Supersymmetry of AdS and flat IIB backgrounds

TL;DR

This paper systematically classifies supersymmetric IIB supergravity backgrounds with warped AdS and flat spacetime factors, establishing relations between geometry, fluxes, and preserved supersymmetries, and deriving new mathematical theorems connecting Killing spinors to Dirac operators.

Contribution

It provides a comprehensive classification of supersymmetric warped AdS and flat IIB backgrounds, including explicit supersymmetry counts and new Lichnerowicz-type theorems linking Killing spinors to Dirac zero modes.

Findings

AdS backgrounds preserve N=2^{[n/2]} k for n≤4 and N=2^{[n/2]+1} k for 4<n≤6 supersymmetries.

Flat backgrounds preserve N=2^{[n/2]} k for 2<n≤4 and N=2^{[(n+1)/2]} k for 4<n≤7 supersymmetries.

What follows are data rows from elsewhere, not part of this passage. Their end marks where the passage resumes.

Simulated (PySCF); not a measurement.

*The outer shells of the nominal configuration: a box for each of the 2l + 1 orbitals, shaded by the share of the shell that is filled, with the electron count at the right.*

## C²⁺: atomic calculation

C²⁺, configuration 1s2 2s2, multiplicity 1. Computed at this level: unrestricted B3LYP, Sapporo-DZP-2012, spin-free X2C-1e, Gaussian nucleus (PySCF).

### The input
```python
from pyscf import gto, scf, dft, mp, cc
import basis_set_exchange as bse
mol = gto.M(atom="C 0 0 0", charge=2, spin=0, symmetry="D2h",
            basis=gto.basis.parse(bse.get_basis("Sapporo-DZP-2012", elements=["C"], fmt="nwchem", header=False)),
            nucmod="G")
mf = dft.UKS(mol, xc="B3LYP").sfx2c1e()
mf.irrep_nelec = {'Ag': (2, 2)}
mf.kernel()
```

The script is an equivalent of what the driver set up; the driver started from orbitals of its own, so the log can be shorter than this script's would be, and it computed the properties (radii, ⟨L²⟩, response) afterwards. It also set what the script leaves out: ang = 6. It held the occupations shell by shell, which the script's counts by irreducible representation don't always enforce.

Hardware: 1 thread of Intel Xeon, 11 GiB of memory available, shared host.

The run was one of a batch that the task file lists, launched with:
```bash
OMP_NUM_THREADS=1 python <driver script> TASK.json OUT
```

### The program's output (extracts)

Killing spinors do not factorize into AdS and internal space components.

Abstract

We present a systematic description of all warped $AdS_n\times_w M^{10-n}$ and ${\mathbb{R}}^{n-1,1}\times_w M^{10-n}$ IIB backgrounds and identify the a priori number of supersymmetries $N$ preserved by these solutions. In particular, we find that the $AdS_n$ backgrounds preserve $N=2^{[{n\over2}]} k$ for $n\leq 4$ and $N=2^{[{n\over2}]+1} k$ for $4<n\leq 6$ supersymmetries and for $k\in {\mathbb{N}}_{+}$ suitably restricted. In addition under some assumptions required for the applicability of the maximum principle, we demonstrate that the Killing spinors of $AdS_n$ backgrounds can be identified with the zero modes of Dirac-like operators on $M^{10-n}$ establishing a new class of Lichnerowicz type theorems. Furthermore, we adapt some of these results to ${\mathbb{R}}^{n-1,1}\times_w M^{10-n}$ backgrounds with fluxes by taking the AdS radius to infinity. We find that these backgrounds preserve $N=2^{[{n\over2}]} k$ for $2<n\leq 4$ and $N=2^{[{n+1\over2}]} k$ for $4<n\leq 7$ supersymmetries. We also demonstrate that the Killing spinors of $AdS_n\times_w M^{10-n}$ do not factorize into Killing spinors on $AdS_n$ and Killing spinors on $M^{10-n}$.